FBI Director Christopher Wray referred to “malign foreign influence with, potentially, public corruption” during a Senate committee hearing Thursday where participants described Hunter Biden’s alleged misconduct in overseas business dealings in a hypothetical manner.
When asked specifically about the case of President Joe Biden’s son, Wray described it as an “ongoing investigation that I expect our folks to pursue aggressively.”
Sen. Charles Grassley, R-Iowa, ranking member of the Senate Judiciary Committee, raised the Hunter Biden issue early in the hearing by talking about efforts—reported by FBI whistleblowers—to close down an investigation into the president’s son ahead of the 2020 presidential election.
“In August 2020, the FBI supervisory intelligence analysts opened an assessment. This August 2020 assessment served as a vehicle by which the FBI headquarters team falsely labeled Hunter Biden information as you-know-what disinformation,” Grassley said, referring to partisan Democrats’ claim of Russian interference in the election.
“In October 2020, an avenue of reporting on Hunter Biden was ordered closed,” the Iowa Republican added. “That Hunter Biden information related to potential criminal activity. According to whistleblowers, the reporting was either verified or verifiable, via criminal search warrants. But it was shut down on the basis of it being at risk of disinformation.”
Grassley asked Wray about “politically exposed” individuals involved with allegedly improper or illegal foreign financial transactions.
“I’m not asking about a case here. … If the FBI received information that foreign persons had evidence of improper or unlawful financial payments paid to elected officials or other politically exposed persons, would that pose a national security concern?” Grassley asked the FBI director.
Wray stressed that it would depend on the facts and circumstances of the individual case.

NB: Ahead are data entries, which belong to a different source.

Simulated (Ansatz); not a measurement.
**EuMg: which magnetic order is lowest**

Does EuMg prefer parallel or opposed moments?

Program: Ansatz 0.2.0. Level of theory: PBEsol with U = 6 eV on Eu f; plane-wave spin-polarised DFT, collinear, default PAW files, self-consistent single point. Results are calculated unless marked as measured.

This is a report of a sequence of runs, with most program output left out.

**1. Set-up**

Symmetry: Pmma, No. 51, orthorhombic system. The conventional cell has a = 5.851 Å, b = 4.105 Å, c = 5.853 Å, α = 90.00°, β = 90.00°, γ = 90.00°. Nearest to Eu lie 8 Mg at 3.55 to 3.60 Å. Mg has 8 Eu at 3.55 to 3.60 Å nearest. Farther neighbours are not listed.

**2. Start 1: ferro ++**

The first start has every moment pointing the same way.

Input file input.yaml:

“The kind of conduct you’re describing is typically something we would look at very closely through our efforts at malign foreign influence. It starts to shade into a blend of what we call malign foreign influence with, potentially, public corruption, and it’s something we take seriously,” Wray said.
The hearing came a week after Grassley wrote a letter to Wray and his boss, Attorney General Merrick Garland, about reports from whistleblowers who reported on politicized efforts by the FBI to suppress a probe of Hunter Biden, and falsely characterize anything negative about the president’s son as “Russian disinformation.”
U.S. Attorney for Delaware David Weiss is leading an investigation into Hunter Biden’s foreign business deals, conducted both while his father was vice president and afterward. Federal prosecutors are looking at possible charges over taxes and lying to investigators, according to recent news reports.
“What steps should the FBI take to vet or more fully investigate evidence of improper or unlawful financial payment paid to elected officials and other politically exposed persons?” Grassley asked.
Wray replied: “There could be an assessment. There could be an investigation. There could be any number of steps that would be taken to make sure that there is not a national security risk.”
To date, the younger Biden has not been charged with anything.
During the question-and-answer session between Grassley and Wray, both seemed to support protecting whistleblowers.
“Do you agree that any retaliatory conduct against whistleblowers must be disciplined?” the Iowa lawmaker said.
Wray responded: “I think retaliatory conduct against whistleblowers is unacceptable. They serve a very, very important role in our system.”
After information about Hunter Biden’s foreign business activities in Ukraine, Russia, China, and other countries surfaced in 2019, two Senate committee chairmen at the time—Sen. Ron Johnson, R-Wis., on the Homeland Security and Governmental Affairs Committee and Grassley on Judiciary—opened an investigation in 2020.
“In August 2020, Sen. Johnson and I received an unsolicited and unnecessary briefing from the FBI. This briefing reportedly was related to our [Hunter] Biden investigation. In the end, the briefing had nothing to do with it,” Grassley said, adding:
The briefing was instituted after the FBI received pressure from my Democrat colleagues to do just that. The content of that briefing [was] later leaked in order to falsely paint the Grassley-Johnson investigation as advancing you-know-what Russian disinformation.
That briefing was held the very same month the FBI opened the assessment that was used to label Hunter Biden’s information as you-know-what disinformation. Considering the timing of events, the timing draws very serious concern. The FBI’s credibility is on the line.
By contrast, Grassley said, the FBI greenlighted a long investigation into then-President Donald Trump and “Russian collusion” with his presidential campaign based on scant evidence. Yet the bureau closed down a probe of Hunter Biden, he said.
Later in the hearing, Sen. Marsha Blackburn, R-Tenn., asked about the two cases.
“Americans look at what they perceive to be, and I think rightly so, a ton of money that was wasted on the Russia collusion investigation. So, do you agree that the allegation of secret collusion between President Trump and Russia was a hoax?”
Wray responded, “I don’t think that’s the terminology I would use.”
Blackburn then asked, “Do you agree that the Hunter Biden laptop was not Russia disinformation?”
Wray replied: “Now you are asking about an ongoing investigation that I expect our folks to pursue aggressively, and I can’t comment on that.”